Was anyone terribly surprised by the Social Attitudes Survey published today suggesting that most people thought that, in order to be British, you should be able to speak English? Some 95 per cent thought so; the only curiosity being that in 2006 the figure was as low as 86 per cent. Nor indeed is it terribly odd that, as the authors point out, the threshold for Britishness is getting higher. As the survey from January points out, three in four people think immigration numbers should be reduced; the question of identity has to be seen in that context.
One interesting aspect of the survey is the decrease in the numbers of people who think Christianity is an important component of Britishness – fewer than a quarter do so, down from 32 per cent in 1995 – or nearly a third. Now obviously, Christianity can’t be a pre-requisite for Britishness but the larger question is whether it’s an important component of the culture. I think it’s self-evident that it is: prior to the Reformation, as a Catholic culture, after it, as a generally Protestant one. And, since the PM was obliging enough to pin British values to Magna Carta last week, it’s worth taking a look at the very first bit of the text, the preamble, which is stuffed with references to God and his church, and the first article, which is to do with the freedom of the church – with which, unfortunately, Henry VIII played fast and loose.

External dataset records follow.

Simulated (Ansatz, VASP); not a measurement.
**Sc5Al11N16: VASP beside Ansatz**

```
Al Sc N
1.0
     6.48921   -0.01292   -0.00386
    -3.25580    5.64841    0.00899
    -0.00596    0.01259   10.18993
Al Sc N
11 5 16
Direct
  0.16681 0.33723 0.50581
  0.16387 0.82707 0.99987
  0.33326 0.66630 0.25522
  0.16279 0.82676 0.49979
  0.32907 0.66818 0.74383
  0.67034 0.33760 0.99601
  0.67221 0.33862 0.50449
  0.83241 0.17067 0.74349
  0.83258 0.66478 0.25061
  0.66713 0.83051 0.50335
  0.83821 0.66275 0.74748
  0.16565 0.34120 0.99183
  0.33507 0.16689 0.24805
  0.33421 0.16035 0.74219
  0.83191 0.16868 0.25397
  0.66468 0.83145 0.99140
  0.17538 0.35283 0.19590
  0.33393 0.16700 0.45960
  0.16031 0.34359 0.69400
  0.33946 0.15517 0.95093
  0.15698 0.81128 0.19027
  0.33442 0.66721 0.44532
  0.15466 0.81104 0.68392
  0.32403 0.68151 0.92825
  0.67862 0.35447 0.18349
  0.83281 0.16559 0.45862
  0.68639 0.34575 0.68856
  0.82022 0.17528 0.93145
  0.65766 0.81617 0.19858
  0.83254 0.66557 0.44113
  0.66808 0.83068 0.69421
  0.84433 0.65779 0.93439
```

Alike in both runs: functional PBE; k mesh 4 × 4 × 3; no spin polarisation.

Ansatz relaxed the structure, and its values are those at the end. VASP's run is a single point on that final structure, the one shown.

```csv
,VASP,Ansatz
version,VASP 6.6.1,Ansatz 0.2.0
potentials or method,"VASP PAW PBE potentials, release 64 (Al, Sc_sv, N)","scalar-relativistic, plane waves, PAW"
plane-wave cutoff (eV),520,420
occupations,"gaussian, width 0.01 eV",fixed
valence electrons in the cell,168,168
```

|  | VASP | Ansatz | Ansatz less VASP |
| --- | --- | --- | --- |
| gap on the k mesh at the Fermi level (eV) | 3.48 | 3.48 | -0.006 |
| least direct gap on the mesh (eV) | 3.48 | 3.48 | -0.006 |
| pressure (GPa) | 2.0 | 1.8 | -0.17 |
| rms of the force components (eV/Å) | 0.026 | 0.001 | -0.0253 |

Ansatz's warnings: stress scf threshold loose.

Here’s a translation of the first bit:
‘Preamble: John, by the grace of God, king of England, lord of Ireland, duke of Normandy and Aquitaine, and count of Anjou, to the archbishop, bishops, abbots, earls, barons, justiciaries, foresters, sheriffs, stewards, servants, and to all his bailiffs and liege subjects, greetings. Know that, having regard to God and for the salvation of our soul, and those of all our ancestors and heirs, and unto the honor of God and the advancement of his holy Church and for the rectifying of our realm, we have granted as underwritten by advice of our venerable fathers, Stephen, archbishop of Canterbury, primate of all England and cardinal of the holy Roman Church, Henry, archbishop of Dublin, William of London, Peter of Winchester, Jocelyn of Bath and Glastonbury, Hugh of Lincoln, Walter of Worcester, William of Coventry, Benedict of Rochester, bishops; of Master Pandulf, subdeacon and member of the household of our lord the Pope, of brother Aymeric (master of the Knights of the Temple in England), and of the illustrious men William Marshal, earl of Pembroke, William, earl of Salisbury, William, earl of Warenne, William, earl of Arundel, Alan of Galloway (constable of Scotland), Waren Fitz Gerold, Peter Fitz Herbert, Hubert De Burgh (seneschal of Poitou), Hugh de Neville, Matthew Fitz Herbert, Thomas Basset, Alan Basset, Philip d’Aubigny, Robert of Roppesley, John Marshal, John Fitz Hugh, and others, our liegemen.
‘1. In the first place we have granted to God, and by this our present charter confirmed for us and our heirs forever that the English Church shall be free, and shall have her rights entire, and her liberties inviolate; and we will that it be thus observed; which is apparent from this that the freedom of elections, which is reckoned most important and very essential to the English Church, we, of our pure and unconstrained will, did grant, and did by our charter confirm and did obtain the ratification of the same from our lord, Pope Innocent III, before the quarrel arose between us and our barons: and this we will observe, and our will is that it be observed in good faith by our heirs forever. We have also granted to all freemen of our kingdom, for us and our heirs forever, all the underwritten liberties, to be had and held by them and their heirs, of us and our heirs forever.’
The references to “our lord the Pope” are interesting, no? Anyway, as regards England (at least) and Christianity, I think it’s pretty apparent how things stand.
PS: The late SDLP leader, Gerry Fitt, recalled one grand lady telling him how she remembered the date of Magna Carta. ‘Like an early lunch…12.15.’